Floating point reproducibility across devices

Lukas_E_1 · ‎08-08-2014

Hi all,

Is there a way to get reproducible float results from kernels across all devices?

I'm running an OpenCL kernel on different devices (different CPUs and GPUs), and the computation results for floats differ.

On a system with an i7-3770 CPU, its integrated Intel HD 4000 GPU, and an AMD Capeverde GPU, all possible combinations of OpenCL platform (AMD or Intel) and device lead to bit-by-bit identical results.

On another system with an i3-4010U CPU (with integrated HD 4400 GPU), the Intel OpenCL platform on the GPU produces the same results as the first system, but for the CPU, results differ.
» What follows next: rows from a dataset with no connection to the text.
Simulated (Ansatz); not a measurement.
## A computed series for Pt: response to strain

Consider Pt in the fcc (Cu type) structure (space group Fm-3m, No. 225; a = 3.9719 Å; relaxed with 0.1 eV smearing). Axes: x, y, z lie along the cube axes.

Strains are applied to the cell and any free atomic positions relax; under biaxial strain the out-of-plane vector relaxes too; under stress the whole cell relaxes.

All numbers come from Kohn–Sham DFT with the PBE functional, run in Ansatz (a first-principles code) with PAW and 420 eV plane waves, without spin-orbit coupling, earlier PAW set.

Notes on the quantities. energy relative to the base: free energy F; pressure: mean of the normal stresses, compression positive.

The kernel compiler command line is always "-cl-fp32-correctly-rounded-divide-sqrt".

Arik_N_Intel · ‎08-12-2014

Hi Lukas,

Can you please provide a minimal reproducer for the problem?

Thanks,

Arik

Lukas_E_1 · ‎09-15-2014

Hi Arik,

sorry for the delay. Here is the kernel code where we're seeing the issue:

__kernel void warpCoord(__global float2 *restrict outputPos,
                        const float4 A,       // fx, fy, cx, cy
                        const float4 coeff_1, // k1, k2, p1, p2
                        const float4 coeff_2, // k3, k4, k5, k6
                        const float4 ir_r1, const float4 ir_r2,
                        const float4 ir_r3)
{
    int4 iSP;
    iSP.s0 = get_global_id(0);
    iSP.s1 = get_global_id(1);
    iSP.s2 = get_global_size(0); // frame width
    iSP.s3 = get_global_size(1); // frame height

    float3 pos = (float3)(iSP.x * ir_r1.x + iSP.y * ir_r1.y + ir_r1.z,
                          iSP.x * ir_r2.x + iSP.y * ir_r2.y + ir_r2.z,
                          iSP.x * ir_r3.x + iSP.y * ir_r3.y + ir_r3.z);
    pos /= pos.z;

    float x2 = pos.x * pos.x;
    float y2 = pos.y * pos.y;
    float r2 = x2 + y2;
    float _2xy = 2 * pos.x * pos.y;
    float kr = (1 + ((coeff_2.s0 * r2 + coeff_1.s1) * r2 + coeff_1.s0) * r2) /
               (1 + ((coeff_2.s3 * r2 + coeff_2.s2) * r2 + coeff_2.s1) * r2);
    float2 pos_dist = (float2)(
        A.s0 * (pos.x * kr + coeff_1.s2 * _2xy + coeff_1.s3 * (r2 + 2 * x2)) +
            A.s2,
        A.s1 * (pos.y * kr + coeff_1.s2 * (r2 + 2 * y2) + coeff_1.s3 * _2xy) +
            A.s3);

    float2 fDP = (float2)(pos_dist.x, pos_dist.y);

    outputPos[iSP.s0 + iSP.s1 * iSP.s2] = fDP;
}

The kernel arguments to reproduce this are:

A = {1, 1, 0, 0}
coeff_1 = {0, 0, 0, 0}
coeff_2 = {0, 0, 0, 0}
ir_r1 = {1, 0, 0, 0}
ir_r2 = {0, 1, 0, 0}
ir_r3 = {0, 0, 1, 0}
outputPos is a buffer with global_size(0) * global_size(1) * sizeof(cl_float2) bytes

The expected output is for each element in outputPos to contain it's 2D position in the array.